I had dinner again this week at Atelier. This time, I brought you something - les menus. As the restaurant will not officially open in full force until September 5th, consider these working drafts. Today they are current, tomorrow they may change.
Stay tuned after the jump for the secrets of making bread and crinkle-cut fries.
Pastry chef Kazutoshi Narita is responsible for the desserts and the bread. To the latter, the hotel built a boulangerie room. It took three days for the ovens to pre-heat. Earlier this week house-made bread began making sporadic appearances. The bread was good, but not as good as the stuff in Vegas. Robuchon said it takes nine months to get to pain perfection because the bread is made with natural yeasts. When bread is being made, all the yeasty molecules circulate in the air and settle around the room, creating a sort of "live" environment that will ultimately give a little somethin’ somethin’ back to the bread and make it better. Because the baking room is brand new and ultra-clean, it’ll take nine months for the room to become "seasoned". I’d never heard this before, butI asked a few chefs and their consensus was…oui, c’est vrai. One explained that this is the reason that old boulangeries are better and why bakers never want to move.

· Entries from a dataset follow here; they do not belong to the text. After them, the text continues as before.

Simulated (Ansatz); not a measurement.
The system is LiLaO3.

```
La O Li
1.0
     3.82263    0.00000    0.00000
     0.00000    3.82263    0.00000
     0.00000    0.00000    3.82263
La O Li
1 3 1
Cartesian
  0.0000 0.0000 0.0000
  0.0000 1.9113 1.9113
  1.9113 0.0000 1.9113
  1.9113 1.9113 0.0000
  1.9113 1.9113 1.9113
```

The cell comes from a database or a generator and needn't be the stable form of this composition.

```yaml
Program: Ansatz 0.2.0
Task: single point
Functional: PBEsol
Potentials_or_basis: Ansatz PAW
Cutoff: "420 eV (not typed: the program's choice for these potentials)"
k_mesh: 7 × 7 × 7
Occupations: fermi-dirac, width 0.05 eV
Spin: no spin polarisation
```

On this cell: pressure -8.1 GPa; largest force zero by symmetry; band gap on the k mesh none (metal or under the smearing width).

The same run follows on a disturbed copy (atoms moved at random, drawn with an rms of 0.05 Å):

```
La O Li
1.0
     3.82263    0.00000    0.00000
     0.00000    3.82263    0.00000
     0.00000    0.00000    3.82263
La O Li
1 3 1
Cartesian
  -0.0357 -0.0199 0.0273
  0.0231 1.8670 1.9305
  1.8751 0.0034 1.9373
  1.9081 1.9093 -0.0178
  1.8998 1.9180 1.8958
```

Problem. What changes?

I’m particularly fond of Le Boeuf, the hand-cut beef tartare served with small crinkle-cut French fries. Crinkle-cut’s the optimum shape for maximum crispiness as the crinkles create more fry surface area. Les frites are visually reminiscent of the Ore-Ida crinkle-cut French fry. How do they cut them? I was expecting a slick Japanese Ginzu-type vegetable slicer. Robuchon brought out something resembling a slim all-metal version of a baker's bench knife, except the blade was rippled and had an angled edge. “This is how my mother made French fries, so I had this made for me in France,” he explained. Knowing his penchant for precision I wondered whether the potatoes were first peeled, then cut into perfect squares, then cut with maman’s wavy fry slicer. “Not even,” he shrugged, “we just cut them.”